A bill now before the General Assembly that would place sharp restrictions on the local governments’ ability to offer broadband and wireless services has come under fire from municipalities across the state.
The Local Government Fair Competition Act, which had just passed the House Public Utilities Committee at press time, would require municipalities providing Internet service to turn a profit within four years, along with holding two public hearings and a special election. The law would also prohibit them from subsidizing such services.
The bill’s proponents, including the Alliance of North Carolina Independent Telephone Companies, assert that local governments enjoy an unfair advantage because they don’t have to pay taxes and can subsidize an Internet service even if it’s not making money.
Those opposing the bill—including the North Carolina League of Municipalities and the cities of Chapel Hill, Durham, Fayetteville and Greensboro—counter that it’s simply a handout to the telecommunications companies that will hamper municipalities’ ability to provide an important economic-development tool, especially in rural areas that private industry might otherwise neglect.
“This would severely affect the ability of local governments to offer this service—it’s that simple,” said General Manager Hunter Goosmann, of ERC Broadband, an arm of the nonprofit Educational Resource Consortium that aims to ensure that there is Internet service throughout Western North Carolina. “The concern is that it will cripple North Carolina’s ability to compete and extend this infrastructure. It would especially have an effect in the eastern and western parts of the state, which are more rural and are trying to use this to build their economy.”
Goosmann emphasized, however, that ERC hasn’t taken an official position on the bill. “We’re kind of stuck in the middle here,” he explained. “We have to work with local governments, small business and large companies to do what we do.”
At least one supporter of the bill agrees with that assessment but believes it’s a good thing. “Yes, it will definitely harm the ability of local governments to provide this, [but] that’s in its favor,” said John Hood, president of The John Locke Foundation, a conservative Raleigh think tank.
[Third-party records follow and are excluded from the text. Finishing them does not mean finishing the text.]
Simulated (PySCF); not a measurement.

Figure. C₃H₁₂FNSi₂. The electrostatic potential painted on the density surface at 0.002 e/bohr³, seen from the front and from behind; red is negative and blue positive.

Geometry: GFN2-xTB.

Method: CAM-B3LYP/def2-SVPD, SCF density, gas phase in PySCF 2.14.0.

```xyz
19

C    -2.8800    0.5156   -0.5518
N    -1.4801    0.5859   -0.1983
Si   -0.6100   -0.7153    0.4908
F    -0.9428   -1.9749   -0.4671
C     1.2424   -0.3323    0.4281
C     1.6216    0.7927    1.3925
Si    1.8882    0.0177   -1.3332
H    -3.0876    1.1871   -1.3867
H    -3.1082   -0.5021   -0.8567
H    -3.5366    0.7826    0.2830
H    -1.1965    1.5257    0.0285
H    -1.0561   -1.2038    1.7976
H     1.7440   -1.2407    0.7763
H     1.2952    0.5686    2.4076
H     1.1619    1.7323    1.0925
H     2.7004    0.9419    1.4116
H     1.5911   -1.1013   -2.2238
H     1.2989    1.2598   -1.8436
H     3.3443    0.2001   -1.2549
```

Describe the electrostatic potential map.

“This is scaling back government from expanding beyond its proper scope,” said Hood, adding, “Government should be in the business of providing real utilities like roads, sewer, water instead of muscling in on private business. It may not be as sexy, but it needs to be dealt with.”
But he disputed the idea that rural areas would be harmed by the measure as much as its opponents maintain. “That’s just empirically false. We shouldn’t assume that broadband service will come to those areas in the same way it would to Asheville or Charlotte. There are ways you can get Internet service on the side of a mountain.”
But Wally Bowen, executive director of the Mountain Area Information Network, sees the proposal as a corporate power grab. “This would … cut off the ability to get these services from anywhere besides a cable or telephone company,” he said. “This is fundamentally about corporate control—there are bills like this all around the country. There’s a full-court press by corporations to take this away from municipalities.” MAIN, an Asheville-based nonprofit, provides Internet access in rural areas.
All five of the bill’s sponsors on the Public Utilities Committee received $4,000 or more in campaign contributions from telecommunications-industry political-action committees, according to a report in the June 6 [Durham] Independent Weekly.
Meanwhile, a Senate bill co-sponsored by Buncombe County Democrat Martin Nesbitt would move in the opposite direction, allocating a portion of each municipality’s sales-tax revenues for providing broadband and community media centers, as well as restoring local governments’ authority over cable-TV franchise renewals in order to help fund public-access channels.